|We don't bite newbies here... much|
I've been working on a project involving Oracle and DBI. Today I ran into a problem.
Essentially, it comes down to this: should Perl cover for the mistakes of others?
Read the <BACKGROUND> section at the bottom if you want the nitty-gritty.
Today I found what the DBA's and I believe to be a bug with Oracle. I was able to work around it easily using merlyn's highlander solution, but I also installed a command-line switch so that the people in the future can turn it off. I don't think Perl should be relied on to account for an Oracle bug. What's crazy is, most of the team didn't seem interested in whether or not it was an Oracle bug. "Just fix it!!"
The irony is that, with me being a Perl guy, you would think I would rush to find a Perl solution, and that the Oracle guys would rush to find an Oracle solution. Here, it was the opposite. I was the lone voice in the room, urging that the matter be taken up with Oracle. And since the Perl solution was already in place and working, they couldn't accuse me of laziness. I just want the Right Tool to fix the Right Problem. Or maybe just the Same Tool to fix Its Own Problem.
There seems to be a problem with Oracle's (relatively) new EXCHANGE PARTITION feature. This feature allows a partitioned table to exchange one of its partitions with another table, like rerouting a pointer. This means that you can construct (in a temporary table on a separate machine) the data you want to use in the production database, and then swap it into the production database with nearly zero performance degradation. It's a cool feature.
So, we have a table partitioned into a bunch of sections, all of which we want to work on simultaneously. We use Perl to do all the manipulation.
There are multiple fork()ed processes that run a series of steps to manipulate the temporary tables, all eventually leading to the EXCHANGE command. The problem is this: when two tables are ready for the EXCHANGE at the same time, Oracle freezes more often than not.

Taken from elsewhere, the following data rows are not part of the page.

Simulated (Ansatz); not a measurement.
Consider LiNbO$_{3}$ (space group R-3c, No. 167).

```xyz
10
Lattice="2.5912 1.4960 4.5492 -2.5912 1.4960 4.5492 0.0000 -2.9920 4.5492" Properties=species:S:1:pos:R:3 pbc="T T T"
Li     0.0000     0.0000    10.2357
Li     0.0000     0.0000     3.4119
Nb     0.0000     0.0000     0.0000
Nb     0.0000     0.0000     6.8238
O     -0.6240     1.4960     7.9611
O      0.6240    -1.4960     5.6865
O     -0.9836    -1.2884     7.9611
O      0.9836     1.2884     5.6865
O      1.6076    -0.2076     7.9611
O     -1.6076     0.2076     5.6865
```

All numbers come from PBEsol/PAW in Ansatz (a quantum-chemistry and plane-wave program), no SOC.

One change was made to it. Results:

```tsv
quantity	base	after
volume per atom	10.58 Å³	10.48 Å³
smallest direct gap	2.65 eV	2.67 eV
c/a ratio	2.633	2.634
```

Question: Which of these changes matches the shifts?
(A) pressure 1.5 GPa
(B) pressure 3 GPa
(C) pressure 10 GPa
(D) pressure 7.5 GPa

Looking into the internals, it appears that the EXCHANGE locks the entire table for one exchange, at the same time as the other is trying to get one only on the partition. It's an exclusive, blocking lock, which requires the DBA person to kill the entire process if nothing happens. What I can't figure out is, why doesn't it do the exchange after it gets the lock? It just does nothing. We couldn't even execute a SELECT or DESCribe. One DBA believed it to be a bug with Oracle, and one that probably won't be fixed soon. It seems to me that any time this happens to a database, where no queries are possible, and no error is returned, it's safe to say it's something Oracle should look at.
I'm not much of a DBA, so if anyone has worked with this problem before and knows something about it, /msg me! Thanks merlyn for the highlander solution!